[Date Prev][Date Next][Thread Prev][Thread Next][Date Index][Thread Index]

Re: [ddlm-group] CIF-2 changes

To: Group finalising DDLm and associated dictionaries <[email protected]>
Subject: Re: [ddlm-group] CIF-2 changes
From: "Herbert J. Bernstein" <[email protected]>
Date: Wed, 11 Nov 2009 12:49:18 -0500 (EST)
In-Reply-To: <[email protected]>
References: <C7208339.123F8%[email protected]><[email protected]>

Dear Colleagues,

   For many years to come, we will be dealing with both data sets and 
dctionaries in a mixture of CIF 1, CIF 1.1 and CIF 2 conventions, with 
dictionaries conforming to DDL1, DDL2, DDLm-2007, DDLm-2008, and 
DDLm-2009.  We will need software that is multi-lingual, and David has 
suggested one good use of the alias mechanism to help in that process. 
That having been said, we still need to define cleanly and clearly where 
we want to end up after things are cleaned up and organized. To that end, 
I think it is reasonable to just define what is needed for CIF2/DDLm-2009 
conformance, and then, as a separate issue, work out how best to provide 
the necessary multi-lingual software infrastructure.

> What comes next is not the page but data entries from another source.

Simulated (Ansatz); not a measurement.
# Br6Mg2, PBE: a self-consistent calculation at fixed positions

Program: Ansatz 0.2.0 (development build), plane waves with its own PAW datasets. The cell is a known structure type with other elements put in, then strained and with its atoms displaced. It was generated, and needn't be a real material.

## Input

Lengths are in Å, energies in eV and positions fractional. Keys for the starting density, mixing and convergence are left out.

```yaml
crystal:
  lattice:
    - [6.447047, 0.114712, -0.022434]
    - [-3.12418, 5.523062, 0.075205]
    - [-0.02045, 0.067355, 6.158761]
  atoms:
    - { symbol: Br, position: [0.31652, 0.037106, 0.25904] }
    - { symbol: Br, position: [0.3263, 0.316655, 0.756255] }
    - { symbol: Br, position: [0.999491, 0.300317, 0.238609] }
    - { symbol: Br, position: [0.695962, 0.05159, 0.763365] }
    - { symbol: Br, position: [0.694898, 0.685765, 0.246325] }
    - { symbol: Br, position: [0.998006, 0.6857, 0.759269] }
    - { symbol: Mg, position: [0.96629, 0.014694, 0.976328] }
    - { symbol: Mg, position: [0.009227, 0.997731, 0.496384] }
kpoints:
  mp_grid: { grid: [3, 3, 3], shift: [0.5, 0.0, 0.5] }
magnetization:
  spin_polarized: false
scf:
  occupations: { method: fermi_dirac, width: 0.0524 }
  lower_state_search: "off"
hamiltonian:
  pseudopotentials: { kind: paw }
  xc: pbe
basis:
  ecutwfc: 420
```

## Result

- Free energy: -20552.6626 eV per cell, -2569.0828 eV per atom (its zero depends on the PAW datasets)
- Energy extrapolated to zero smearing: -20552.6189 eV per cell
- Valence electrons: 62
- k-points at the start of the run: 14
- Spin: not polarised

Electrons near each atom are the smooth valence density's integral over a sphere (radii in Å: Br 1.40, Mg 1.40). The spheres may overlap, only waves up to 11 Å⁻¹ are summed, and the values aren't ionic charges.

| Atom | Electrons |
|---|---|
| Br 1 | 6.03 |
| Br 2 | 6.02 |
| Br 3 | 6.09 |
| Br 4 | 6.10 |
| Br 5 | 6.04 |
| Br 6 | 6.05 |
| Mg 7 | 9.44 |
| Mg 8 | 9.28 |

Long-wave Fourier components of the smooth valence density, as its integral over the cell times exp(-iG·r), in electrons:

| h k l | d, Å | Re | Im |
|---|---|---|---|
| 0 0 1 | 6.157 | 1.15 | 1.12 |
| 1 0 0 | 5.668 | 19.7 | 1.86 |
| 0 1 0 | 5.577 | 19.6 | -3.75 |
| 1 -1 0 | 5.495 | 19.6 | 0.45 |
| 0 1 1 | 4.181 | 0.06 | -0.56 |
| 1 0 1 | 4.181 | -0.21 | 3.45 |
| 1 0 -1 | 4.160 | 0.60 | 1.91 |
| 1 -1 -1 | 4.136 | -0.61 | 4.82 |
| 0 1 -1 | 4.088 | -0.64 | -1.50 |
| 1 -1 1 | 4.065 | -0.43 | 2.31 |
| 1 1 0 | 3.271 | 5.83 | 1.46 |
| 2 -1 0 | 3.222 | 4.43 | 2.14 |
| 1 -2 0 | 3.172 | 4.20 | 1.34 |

While I, as more of an incrementalist, would have preferred not to have 
gone the "maximally disruptive" route, that is what this group decided on. 
Having made that fundamental decision, it really is time to make some 
final (at least for a few years) decisions on what is properly in 
CIF2/DDLm-2009, tell the community about it and see if we can really use 
it.  Right now what is up for the community to see (the August 2008 
version) is clearly very far from what we are now discussing, and the web 
page http://www.iucr.org/resources/cif/ddl/ddlm has the explicit 
bold-faced statement

"No changes are required in existing archival data files in order to apply 
domain dictionaries written in DDLm"

David's third option will allow us to adopt Nick's changes and still 
deliver on that promise.  There are some minor problems with random
data sets that may have non-conforming non-delimited strings, or be
using the CIF 1.1 line folding protocol.  If that proves to be an
issue we can provide front-ends that, in addition to doing the alias
conversions, also quote non-compliant non-delimited strings and
unfold folded lines, but most of the practical issues for journal
CIFs will be resolved by just honoring the aliases at an early stage.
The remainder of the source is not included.